No, the jerk in his ultimate glory, would turn to solipsism. The so-called others are not idiots. They are denied even the meager dignity of their idiocy. They are mere figments of the jerk's imagination.

Eric Schwitzgebel said...

Thanks for the comments, Callan and Michel!

Callan: Although the "jerk" as I define it has some resemblance to each of the "dark triad" personality disorders (sociopathic, narcissistic, and Machivellian), I don't think it's quite the same as any of them. The sociopathic personality, for example, involves impulsiveness, which might be no part of the "jerk". I'm broadly sympathetic with scaling this as you say, but dimensions can come apart.

Michel: But that's the solipsist, not the jerk!

Callan S. said...

Eric, so maybe instead of the sociopaths disconnection from any moral code, the Jerk, even at its extreme, has some moral code, but just applies it to other human beings as much as you and I apply our moral code to granules of sand or pieces of lint?

Thanks for the reply. Hope you don't mind questions :)

Eric Schwitzgebel said...

My view is that jerks can be very moralistic, in a way. Some characterizations of Martin Luther King, Jr., suggest that he might have been a jerk. I don't know if that's right, but we can at least contemplate the case: harnessing one's self-important ego to a cause and pushing it forward in an arrogant way that no "sweetheart" would ever do. A highly moral concern for humanity or for particular moral principles (vegetarianism, workers' rights...) is entirely compatible with a jerkish attitude toward the people in your immediate environment.

Edward Champion said...

Here's a corollary to your thoughts: Very often, the jerk rises in status and begins to promulgate misinformation to the public. When the jerk is challenged, he calls other people who criticizes his viewpoint jerks and uses his fan base to attack the critic, who is often operating from a legitimate dialectic position. We see this with Amanda Palmer, in the way that she rallied her fan base to attack anyone who criticized her for not paying musicians. We see this with Ricky Gervais and Caitlin Moran, when they have vocalized insensitive positions. We saw this recently with Malcolm Gladwell, who was given a review-size space to "respond" to his critics, but did not actually address the criticisms.

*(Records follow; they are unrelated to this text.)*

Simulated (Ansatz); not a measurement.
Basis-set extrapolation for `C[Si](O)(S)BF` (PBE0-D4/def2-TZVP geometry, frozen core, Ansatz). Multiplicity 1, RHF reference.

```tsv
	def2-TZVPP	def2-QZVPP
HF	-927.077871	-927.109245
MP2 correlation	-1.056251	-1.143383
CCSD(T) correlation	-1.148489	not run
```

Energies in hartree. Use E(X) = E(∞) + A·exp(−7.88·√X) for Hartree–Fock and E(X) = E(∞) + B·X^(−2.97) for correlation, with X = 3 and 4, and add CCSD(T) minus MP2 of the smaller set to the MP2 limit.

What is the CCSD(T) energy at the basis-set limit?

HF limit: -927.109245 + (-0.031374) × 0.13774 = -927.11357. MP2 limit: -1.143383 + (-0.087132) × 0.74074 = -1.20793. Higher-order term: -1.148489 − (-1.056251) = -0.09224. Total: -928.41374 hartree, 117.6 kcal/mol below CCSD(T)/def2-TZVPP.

My feeling is that, while common definitions of "jerk" are helpful in identifying rude and/or aberrant behavior, it is equally valuable to consider the power dynamics that lead people to become jerks, that allow jerks to rise upward, and that creates conditions in which jerkdom is likely to be encouraged by fawning acolytes or unquestioning sycophants. But I believe this post is most certainly a helpful start!

Callan S. said...

Eric, are we discriminating between those who know they will be disrupting the status quo for a cause, Vs those who simply don't detect any (or to them, any 'significant') disruption to the status quo in the pursuit of their cause? I'm sure the former is called a jerk, but I'm not sure its the same thing you're talking about.


Edward, I think that is possibly it's own area - 'Jerk wannabes' - people who want to say or do the jerk stuff the person does, but don't have the guts to. Which explains why Gordon Ramsay gets anywhere as a TV entitity.

G. Randolph Mayes said...

Eric, here is a slightly different position.

The ideal jerk is someone who simply has no disposition to consider the feelings of others.

His jerkitude is not even slightly diminished by the fact that he would feel ashamed if he did consider them. It consists in the fact that he has no inclination to consider them.

Consider a man who constantly cheats on his wife. He feels genuinely horrible every time she catches him and sees how much it hurts her, but he does not stop, because he simply has no inclination or capacity to consider her feelings when he is not being forced to.

Is he less of a jerk because of his capacity to feel momentary shame, even though it does not affect his behavior?

I think I would prefer to say this. He is not as bad a person as someone who feels no regret or who even takes pleasure in the harm he is doing. But he is just as much of a jerk.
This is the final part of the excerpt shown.